Review: ZZ Top at Langley Park
ZZ Top at Langley Park
w/ George Thorogood & The Destroyers, Dallas Frasca
Thursday, May 1, 2025
ZZ Top remarkably stayed a tight trio for 51 years before Dusty Hill’s sad passing in 2021, and now drummer Frank Beard’s health problems have forced him to sit out this Australian tour. That leaves the king of style, the man with the golden tone, the right Reverend Billy F. Gibbons, as the sole remaining OG ZZ, a man whose presence is as unique and authentic as ever.
Joining Gibbons for this tour was Hill’s former bass tech Elwood Francis—all fright wig silver hair and a bass with so many strings it would make Cheap Trick’s Rick Neilsen think twice about picking it up—and Beard’s long-term drum tech John Douglas. Promoting from within: we approve.

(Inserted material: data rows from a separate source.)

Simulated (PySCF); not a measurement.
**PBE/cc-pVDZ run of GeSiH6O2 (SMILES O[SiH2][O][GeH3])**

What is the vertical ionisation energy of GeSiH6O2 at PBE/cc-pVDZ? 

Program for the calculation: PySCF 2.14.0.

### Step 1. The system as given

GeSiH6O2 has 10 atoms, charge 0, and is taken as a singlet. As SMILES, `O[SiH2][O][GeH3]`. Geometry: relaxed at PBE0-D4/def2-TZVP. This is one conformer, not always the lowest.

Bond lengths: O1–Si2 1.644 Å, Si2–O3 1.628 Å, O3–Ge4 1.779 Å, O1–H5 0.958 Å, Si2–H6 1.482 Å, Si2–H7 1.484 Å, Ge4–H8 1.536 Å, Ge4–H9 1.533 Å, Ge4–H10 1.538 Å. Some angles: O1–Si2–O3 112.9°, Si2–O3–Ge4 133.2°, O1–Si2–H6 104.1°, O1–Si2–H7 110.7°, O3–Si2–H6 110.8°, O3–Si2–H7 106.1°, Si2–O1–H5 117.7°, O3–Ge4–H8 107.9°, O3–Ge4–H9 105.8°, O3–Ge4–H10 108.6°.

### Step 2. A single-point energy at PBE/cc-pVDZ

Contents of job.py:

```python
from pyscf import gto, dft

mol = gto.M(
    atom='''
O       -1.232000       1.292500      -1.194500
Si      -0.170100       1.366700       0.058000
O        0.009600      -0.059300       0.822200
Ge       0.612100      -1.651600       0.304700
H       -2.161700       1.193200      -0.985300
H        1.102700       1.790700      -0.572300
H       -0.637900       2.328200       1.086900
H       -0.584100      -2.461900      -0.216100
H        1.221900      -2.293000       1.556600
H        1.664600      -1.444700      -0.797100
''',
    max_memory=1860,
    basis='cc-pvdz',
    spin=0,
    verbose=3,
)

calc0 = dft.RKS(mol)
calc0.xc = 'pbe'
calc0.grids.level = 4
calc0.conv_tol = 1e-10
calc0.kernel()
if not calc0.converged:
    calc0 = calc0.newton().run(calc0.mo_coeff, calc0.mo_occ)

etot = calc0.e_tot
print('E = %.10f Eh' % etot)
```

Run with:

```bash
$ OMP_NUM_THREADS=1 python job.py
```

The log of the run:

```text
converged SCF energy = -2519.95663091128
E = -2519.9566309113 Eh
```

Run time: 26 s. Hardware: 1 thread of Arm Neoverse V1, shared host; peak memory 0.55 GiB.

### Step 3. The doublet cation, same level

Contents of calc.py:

First though, we had Melbourne‘s Dallas Frasca, as feisty and gritty a singer and guitarist as her hair is pink. We‘d have preferred a real drummer than the basic drum backing track, this being a rock’n’roll show and all, but Frasca took no prisoners on originals Anything Left To Wonder, River Queen, and Let It Rain, which are good enough that she shouldn’t have needed to finish with a superfluous Led Zeppelin montage. Regardless, the crowd was considerably warmed up.
George Thorogood—like Gibbons, 75 years young—is a born entertainer, a carny barker who talks up his show and has the goods to back up his schtick. How sweet it is, indeed.
Original Destroyers Jeff Simon and Billy Blough (original enough, he joined in 1976, three years after the band formed and over a year before their first album) are the tightest, most telepathic rhythm section you’re likely to hear, while additional guitarist Jim Suhler and sax player Buddy Leach hold their own in esteemed company.

Thorogood and ZZ did more than just about anyone else to bring the blues into the mainstream in the early 1980s, even though both strayed from their purist beginnings in order to do so. Thorogood’s ability to cover blues classics in his and The Destroyer’s style was showcased with stomping renditions of Bo Diddley’s Who Do You Love, John Lee Hooker’s One Bourbon, One Scotch and One Beer, and Hank Williams’ Move It On Over. Continuing the drinking theme, he did a shot before a raucous Gear Jammer, and I Drink Alone was almost as huge a classic as show highlight Bad To The Bone, while Get A Haircut And Get A Real Job struck a chord with the rebels in the crowd. “I see you like the intellectual lyrics!” he jibed.
Thorogood threw a “Thursday night rock party hootenanny” to be remembered, so it’s a shame security insisted on forcing dancing revellers back into their seats throughout the show, restricting the rock’n’roll good times like crowd nazis in 1984 in Kevin Bacon’s movie Footloose.

When ZZ Top took the stage, Gibbons and Francis were resplendent in glittery rhinestone-festooned nudie suits and choreographed grooves, not to mention matching guitars when Francis gives his multi-stringed Frankenstein to his roadie. Their set is a tasty balance of their biggest and best, heavy on the 70s blues classics and the 80s synth-augmented smashes, mostly from breakthrough album Eliminator, with a couple of extras sprinkled in for good measure.
Gibbons is the walking embodiment of louche humour and effortless cool, but he’s happy to let the music do most of the talking, and to be fair, every note he plays is unique, unmistakable, and always sounds amazing, ever since his formative time tripping in Texan psych outfit The Moving Sidewalks.

Jesus Just Left Chicago, Gimme All Your Lovin, I’m Bad I’m Nationwide, more recent underground hit, I Gotsta Get Paid, Just Got Paid, and—complete with white, furry guitars (though these did not revolve, sadly)—Legs were all highlights.
They returned for an encore sporting different suits, purple with leafy motifs and a thousand or so more diamantes each, playing guitars with video screens in them, and went right back to their first album for Brown Sugar (no relation), then El Loco cult fave Tube Snake Boogie, and an awesome cherry on the cake in La Grange.
Crowd chatter seemed pretty unanimous that Thorogood’s party blues were favoured, but from where we stood, both headliners hit a home run, their very different styles showcasing much of what we love about modern blues.